In surprise move, Marjorie Taylor Greene pulls spending bill support as shutdown looms

In surprise move, Marjorie Taylor Greene pulls spending bill support as shutdown looms

U.S. Rep. Marjorie Taylor Greene withdrew her support for a defense appropriations bill Thursday and helped stall efforts by her supposed friend and ally, House Speaker Kevin McCarthy, to pass federal spending legislation.

Greene had voted in favor of the very same measure on Tuesday. The Georgia Republican didn’t stick around to talk to the news media after a procedural vote on the defense funding bill but released a statement on social media saying she flipped because she now wants the measure stripped of any funding for Ukraine.

“Our nation is being invaded at our southern border,” she wrote. “I’m not voting for the rule or the bill because it funds the war in Ukraine, while we’re not defending our own country.”

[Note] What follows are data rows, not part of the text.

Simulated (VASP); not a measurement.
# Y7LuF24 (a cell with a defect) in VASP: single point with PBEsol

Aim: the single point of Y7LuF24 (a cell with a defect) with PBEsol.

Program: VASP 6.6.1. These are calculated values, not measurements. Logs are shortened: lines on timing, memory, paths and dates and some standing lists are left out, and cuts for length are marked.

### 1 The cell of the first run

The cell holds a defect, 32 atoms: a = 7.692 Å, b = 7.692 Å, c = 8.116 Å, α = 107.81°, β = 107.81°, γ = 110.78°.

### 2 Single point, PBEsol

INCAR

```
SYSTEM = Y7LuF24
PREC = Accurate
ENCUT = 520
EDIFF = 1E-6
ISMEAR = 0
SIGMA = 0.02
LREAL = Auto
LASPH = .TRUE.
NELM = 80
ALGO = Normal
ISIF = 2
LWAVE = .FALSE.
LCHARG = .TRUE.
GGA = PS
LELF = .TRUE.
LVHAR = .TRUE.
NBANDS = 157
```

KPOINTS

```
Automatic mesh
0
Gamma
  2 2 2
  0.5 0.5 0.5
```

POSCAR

U.S. Rep. Dan Crenshaw, a Texas Republican and former Navy SEAL, said Greene’s reversal took lawmakers by surprise. Her position, he said, represents a misunderstanding of U.S. involvement in Ukraine.

“It’s not about Ukraine. It’s about defending a world where countries don’t invade one another and screw up our American way of life as a result,” he said.

McCarthy, R-Calif., adjourned the House for the week following the failure to advance the defense appropriations bill. The stalemate casts further doubt on the GOP’s ability to pass a plan to fund the government beyond a Sept. 30 shutdown deadline. Republicans have yet to open negotiations with Democrats but haven’t found a plan that can pass with GOP votes alone.

McCarthy’s latest strategy is to pass the 12 appropriations bills one by one. But with the typically well-supported Pentagon spending legislation failing twice this week, that blueprint seems doomed.

The House Rules Committee is meeting today and could make four more spending bills eligible for floor votes. The rest of the House was sent home for the weekend, although lawmakers were told they could be called back at any time for votes.

Even if these bills manage to win majority support in the House, they represent steep cuts in spending and conservative policies that are unlikely to win support in the Democratic-led Senate.

Senate Leader Chuck Schumer, D-N.Y., on Thursday took the first steps toward introducing a continuing resolution to temporarily fund the federal government while long-term spending plans are ironed out.